That strait is a key oil and gas shipping lane.
Since the war broke out, Brent crude is up about 33.5%. June gas futures on the Dutch TTF are up nearly 50%. The TTF is Europe's main gas market.
The UK buys most of its energy from other countries. So when bulk prices spike abroad, they show up on home bills.
That's how inflation seeps in from a war far away.
Even after the July hike, bills will still sit below the 2022 peak. Back then the government capped bills at £2,500 a year after Russia's war on Ukraine.
October Could Bring Another Hike
Cornwall Insight - an energy firm - thinks the cap will rise again in October to £1,899.44. That's another 2% on top of July.
The UK isn't alone in feeling this.
Germany just banned gas stations from raising pump prices more than once a day. Euro zone energy prices jumped 10.8% in April from a year ago.

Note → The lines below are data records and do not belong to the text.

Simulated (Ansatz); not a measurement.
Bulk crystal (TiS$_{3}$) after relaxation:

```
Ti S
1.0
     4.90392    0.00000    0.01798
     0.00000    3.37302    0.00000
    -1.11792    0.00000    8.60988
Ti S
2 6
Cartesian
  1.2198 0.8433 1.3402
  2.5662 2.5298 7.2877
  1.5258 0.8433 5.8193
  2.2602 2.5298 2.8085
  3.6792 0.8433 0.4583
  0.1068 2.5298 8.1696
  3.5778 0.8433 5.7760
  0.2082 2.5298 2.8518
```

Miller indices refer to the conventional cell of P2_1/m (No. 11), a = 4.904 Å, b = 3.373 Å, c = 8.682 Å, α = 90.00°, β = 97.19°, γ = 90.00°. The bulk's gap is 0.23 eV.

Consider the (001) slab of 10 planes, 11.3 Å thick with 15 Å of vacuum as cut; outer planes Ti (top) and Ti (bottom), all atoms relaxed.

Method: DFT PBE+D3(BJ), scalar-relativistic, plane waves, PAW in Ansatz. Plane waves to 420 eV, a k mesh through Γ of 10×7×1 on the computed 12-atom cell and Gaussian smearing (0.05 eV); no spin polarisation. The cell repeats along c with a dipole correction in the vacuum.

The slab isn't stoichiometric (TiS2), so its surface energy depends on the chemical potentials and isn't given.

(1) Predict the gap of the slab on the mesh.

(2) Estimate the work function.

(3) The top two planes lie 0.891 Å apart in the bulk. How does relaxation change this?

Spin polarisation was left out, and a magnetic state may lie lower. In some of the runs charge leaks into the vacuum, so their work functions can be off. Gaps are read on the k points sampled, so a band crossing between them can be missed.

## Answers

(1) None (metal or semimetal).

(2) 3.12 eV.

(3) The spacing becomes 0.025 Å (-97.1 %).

UK Energy Secretary Ed Miliband posted on X that the cap rise is "deeply unwelcome news." He said the main task is to cool the war. That should bring oil and gas prices down.
What To Watch
Homes are paying more for energy even as they use less. The next big data point is Ofgem's October review.
If the war stays hot, the cap could climb higher than that mark.
For now, the Strait of Hormuz is doing more to set UK bills than Ofgem is.
Cooler heads in the Gulf could ease the bill faster than any UK fix.